Welcome to Issue 18,

This week brought a small piece of magic I didn't see coming — a sugarcane tasting, a garden tour, and a connection that's been quietly waiting in the wings for years. I'll get into it below. There's also a meaty section on irrigation math (a student asked, and I think a lot of you have been wondering the same thing), a heads-up on spider mites, and a Thought of the Week that wandered into territory I didn't expect when I started writing it.

Join me Monday for Garden Office Hours at 5:30pm: Monday Garden Office Hour Livestream. I'll be doing a yard update, showing how I pruned the tomatoes, checking on the chayote, and planting up a few areas while we talk about your gardens too.

Let's dig in.


For Students

Registration Week — Please Read

This is registration week for summer and fall classes. Here's how it works depending on which class you're in:

In-person students: I'll have registration cards in class and will give you time to fill them out. Easy.

Online students: You'll need to register through the online form. I can no longer help with this directly — the office handles it all now. Here's the process:

  • Step 1: Apply at mtsac.edu/noncreditapp. If you need help, tech support info and a live support Zoom link are available here.

  • Step 2: After the application, you can call or email the office to register if you have any trouble with the website: 909-274-4192 or vre@mtsac.edu.

If you have questions, please reach out — and if any of your friends or family have been thinking about taking one of my classes, this is the week to get them signed up.

Regenerative Gardening — Week 11

We're heading into Week 11, and we've got a lot to cover.

We'll start with Your Garden in May — our usual monthly group discussion where I want to hear what you're planning for your gardens this month, and I'll walk through what to expect over the course of May with monthly reminders for things to keep on top of.

After that, we have a lecture on indoor gardening — an introduction to growing plants indoors and keeping them healthy. We'll also cover an introduction to plant nutrients, including NPK and how to remember what each one does (this is one of those things that sticks better with a memory trick, so I'll share mine). If we have time, we'll wrap up with a look at an invasive pest — I haven't picked which one yet, but we'll dig into something practical.

Fundamentals of Sustainability — Week 11

This week we're tackling life cycle analysis and carbon footprints. Life cycle analysis is the framework we use to understand the environmental impact of a product from production all the way through to its end of life — and it's one of the most important tools we have for thinking clearly about sustainability.

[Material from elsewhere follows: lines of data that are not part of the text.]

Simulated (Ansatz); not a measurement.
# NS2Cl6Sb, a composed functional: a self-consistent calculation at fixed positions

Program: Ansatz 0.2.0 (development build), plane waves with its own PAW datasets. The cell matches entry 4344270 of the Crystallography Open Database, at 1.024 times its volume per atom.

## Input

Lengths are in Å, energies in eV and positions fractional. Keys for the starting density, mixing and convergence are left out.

We'll talk about carbon footprints and why they matter, but I also want to push us to look at the complete picture. Carbon is one byproduct of our society that can cause harm to future generations — but it's not the only one. Pollution, environmental destruction, water use, waste — all of these matter too. The goal is to balance the full set of impacts, not just optimize for one number.

A Note for My Online Students

I want to remind everyone in the online classes that I've been posting weekly class reviews on the discussion board. I take the transcripts from our class meetings and run them through an AI tool to create a summary of what we covered, including the discussions we had together. It's a really good way to revisit material from earlier in the semester.

This week I want to encourage all of you to head over to the discussion board, pick one week that interested you, read through the review (you don't have to read the whole thing — just skim what catches your eye), and then post a reply with your thoughts. What stuck with you? What was most valuable? Was there anything you wish we'd gone deeper on?

You don't need to do this every week. But especially when there's a topic you really care about, going back through it and writing up a response is one of the best ways I know to make information stick. And when you reply in the group discussion, your thoughts can help other students who are reviewing the same material. Since this is a free class with no formal homework, this is an optional way to deepen your learning if you have the time and interest.

A Quick Apology About Last Week's Livestream

I owe everyone an apology for the trouble we had starting last Monday's livestream. I figured out what happened, and it was 100% my fault. When I set up the stream, I told the system I'd be streaming from a webcam instead of a mobile device — and that's why my phone wouldn't let me start the stream. I'm sorry for the wasted time at the beginning. Won't happen again. I'll see you all at 5:30pm Monday at the livestream link.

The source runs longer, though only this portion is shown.